However, most of the quant strategies proven effective in traditional capital markets are likely to not work as well when applied to crypto assets. Based on some of our recent experience at IntoTheBlock working on predictive models and quant strategies, I’ve listed some of the factors that I believe can cause the failure of quant models for crypto assets.
1. Small datasets
Many of the machine learning-based quant strategies you find in research papers are trained in decades of data from capital markets. The trading history of most crypto assets can be counted in months, and, even for vehicles like Bitcoin and Ethereum, the datasets remain relatively small. Many machine learning models will have a hard time generalizing any knowledge from such small datasets. Let’s say that you are trying to build a predictive model for the price of an asset like ChainLink (LINK), which is red-hot in recent days. It turns out LINK has a very small trading history, which is insufficient to train most machine learning models in quant finance.
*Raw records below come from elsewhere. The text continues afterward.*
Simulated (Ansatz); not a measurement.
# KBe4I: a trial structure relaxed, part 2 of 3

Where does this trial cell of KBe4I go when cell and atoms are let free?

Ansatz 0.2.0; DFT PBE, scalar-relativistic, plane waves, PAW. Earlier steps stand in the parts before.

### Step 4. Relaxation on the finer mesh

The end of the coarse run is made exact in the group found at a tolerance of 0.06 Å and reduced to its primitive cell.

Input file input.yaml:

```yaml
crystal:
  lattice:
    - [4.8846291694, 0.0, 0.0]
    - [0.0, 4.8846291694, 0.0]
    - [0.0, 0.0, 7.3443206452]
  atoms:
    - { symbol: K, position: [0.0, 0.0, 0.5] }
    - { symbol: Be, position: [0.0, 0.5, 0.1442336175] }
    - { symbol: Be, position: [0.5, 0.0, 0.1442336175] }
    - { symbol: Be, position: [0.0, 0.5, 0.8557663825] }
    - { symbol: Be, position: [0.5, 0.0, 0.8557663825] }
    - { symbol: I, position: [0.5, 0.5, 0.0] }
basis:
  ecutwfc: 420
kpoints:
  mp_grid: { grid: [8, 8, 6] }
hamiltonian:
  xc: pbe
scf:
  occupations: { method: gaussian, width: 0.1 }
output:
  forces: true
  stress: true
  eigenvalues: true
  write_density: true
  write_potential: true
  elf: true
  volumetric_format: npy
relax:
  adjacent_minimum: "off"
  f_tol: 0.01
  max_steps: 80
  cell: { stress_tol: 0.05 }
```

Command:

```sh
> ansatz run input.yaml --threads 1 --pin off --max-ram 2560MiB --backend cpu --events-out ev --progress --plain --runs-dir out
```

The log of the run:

2. Regular ‘outlier’ events
Although the terms “regular” and “outlier” should not be used in the same sentence, I can’t think of a better term to describe what we experience in crypto assets. Massive price crashes or sudden spikes that, in a lapse of a few hours, change the momentum in any crypto asset. These “outlier” events happen quite frequently with many crypto assets.
From a machine learning perspective, most models will be puzzled with these price movements as they haven’t seen anything similar during training. It’s not surprising that many machine learning quant models got decimated during the flash crash of mid-March or failed to capitalize in the sudden increase in volatility of the last few weeks. It is hard to capture knowledge for those types of events during the training of the model.
3. Propensity to overfit
A side effect of the small market datasets in crypto assets is the propensity of most machine learning quant models to overfit or to “optimize for the training dataset.” We constantly see quant models that perform incredibly well during backtesting just to fail when applied to real market conditions.
4. The regular retraining dilemma
Think about this scenario: You have created a predictive model trained on a few years of Bitcoin trading history, then you experience weeks of almost no volatility followed by a few crazy volatile days (not that it has ever happened before ). You would like to retrain the model to capture that knowledge, but how? If you simply retrain the model in the most recent data, there is a strong chance of overfitting while if you wait then the knowledge might not be relevant any longer.
Talent is a very important, and often overlooked aspect, to grow quant investment as a discipline in the crypto space.
This retraining dilemma is a direct consequence of the “regular outlier events” phenomena. If you train a model in a dataset from the last 10 years of the S&P 500, you can design a strategy to retrain the model regularly as it is unlikely the index will deviate too much from its traditional behavior in short periods of time. This regular retraining of models that has been well adopted in traditional quant strategies goes out the window when it comes to crypto.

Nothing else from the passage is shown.